Garcia shrugged off a second-round 73 and went for it Sunday. He played 17 holes to finish out his third round and shot 69 to get into the penultimate pairing for the final round where he stepped to the tee trailing Ben Curtis by three shots.

Then he came out throwing everything he could at a rain-softened Oakland Hills,
and the leaders.

The man who laughed his way through the first two days turned stone-cold serious. He birdied the first hole and eagled the second to get their attention. And by the time he walked to the ninth tee, he was tied for the lead. Even with Curtis and three ahead of Harrington.

What followed was one heck of a battle. Not as iconic as Tiger Woods and Rocco Mediate at Torrey Pines two months ago, but a riveting end to the season's final major.

Garcia was paired with Harrington and Curtis was in the group behind them. And while spectators may have felt like it was Garcia vs. Harrington because Harrington chased him down, then the two traded shot after shot, the young Spaniard said that wasn't the case.

"Not at all. Not at all," he said. "Ben was playing well. I could see that he was hanging in there nicely and he had a good start and he hung on tough.

"So I was I wasn't only focused about Padraig. I thought that Ben had a realistic shot at it, too. And he was 2, 3, 4 under there the whole day, and unfortunately he made a couple bogeys coming in like I did, but it was a three man race and Padraig came up on top."

Even Harrington acknowledged the pressure on Garcia's shoulders. He burst onto the scene nine years when he chased a shot down the fairway at Medinah in 1999 and made a run at Tiger for that PGA title. He sprinted here, too - at the 17th when he hit his 5-iron inside Harrington. Again, he came up short.

Garcia has matured exponentially over the years. Even in the last year. At Carnoustie he put the blame everywhere but on his own shoulders. Here, he admitted he'd done what he could and it simply wasn't enough. Not against the second-best player in the world - a man who's now won back-to-back majors and three of the last six majors.

That Harrington wasn't even on the short list six years ago and Garcia was ...
well, that's something that,
at 28,
he has to handle.

"You know, I said it before, there's guys that get a little bit fortunate; they get in contention, in a major, and manage to get things going their way, either because they play well or because somebody else comes back," he said. "And unfortunately, it hasn't happened to me. I feel like I played well enough to win more than probably more than two majors throughout my career.

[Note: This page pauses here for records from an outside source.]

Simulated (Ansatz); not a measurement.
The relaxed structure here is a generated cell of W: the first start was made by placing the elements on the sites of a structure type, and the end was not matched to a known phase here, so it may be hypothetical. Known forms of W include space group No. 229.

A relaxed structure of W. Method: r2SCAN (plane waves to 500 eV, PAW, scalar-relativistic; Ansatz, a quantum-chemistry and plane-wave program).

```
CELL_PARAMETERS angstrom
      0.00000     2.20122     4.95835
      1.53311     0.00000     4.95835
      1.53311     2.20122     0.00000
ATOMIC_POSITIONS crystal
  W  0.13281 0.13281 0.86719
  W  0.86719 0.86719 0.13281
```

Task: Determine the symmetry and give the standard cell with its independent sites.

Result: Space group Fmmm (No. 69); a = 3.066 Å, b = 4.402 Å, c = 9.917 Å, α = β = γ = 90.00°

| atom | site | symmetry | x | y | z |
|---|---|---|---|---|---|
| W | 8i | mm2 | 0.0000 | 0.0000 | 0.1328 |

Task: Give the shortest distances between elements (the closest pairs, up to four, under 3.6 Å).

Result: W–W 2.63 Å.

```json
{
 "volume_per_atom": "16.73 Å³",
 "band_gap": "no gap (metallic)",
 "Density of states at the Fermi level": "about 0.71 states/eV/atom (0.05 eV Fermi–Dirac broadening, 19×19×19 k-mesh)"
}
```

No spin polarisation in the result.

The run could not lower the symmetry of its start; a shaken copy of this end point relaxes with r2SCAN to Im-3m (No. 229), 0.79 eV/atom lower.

"Unfortunately, it hasn't happened. That doesn't mean that I'm not in the right track. So I'm looking forward to the challenges, and I just am going to keep giving it my best, and it's just a matter of time."

He's contended now at Carnoustie and Bethpage. At Oakland Hills and Augusta National. He's finished second three times, third twice. He has 14 top-10s in majors.

He's on our clock. But more importantly, he's on his own.

Garcia doesn't want the major count to go farther than the current 0-for-43 as a professional, which must feel more like Phil Mickelson's old 0-for-46 as a professional. He doesn't want to see another shot bounce off a pin or another lead disappear. And he doesn't want to hear those questions that seemingly have no answers.

But now - nine years after that first leap - he knows that he still has a bit to learn. And Oakland Hills provided another piece to his major puzzle.

"I love this course. I think it's a hard course, but it's one that you can learn a lot of things about your self and about your game and stuff," he said. "So it's really testing you at all times, and I think that's what a major championship course should do."

A few minutes later, as he was walking away, we asked what he learned about himself this week.

He didn't have to think about it.

"Patience," he said, forcing a smile. "It's huge in this game."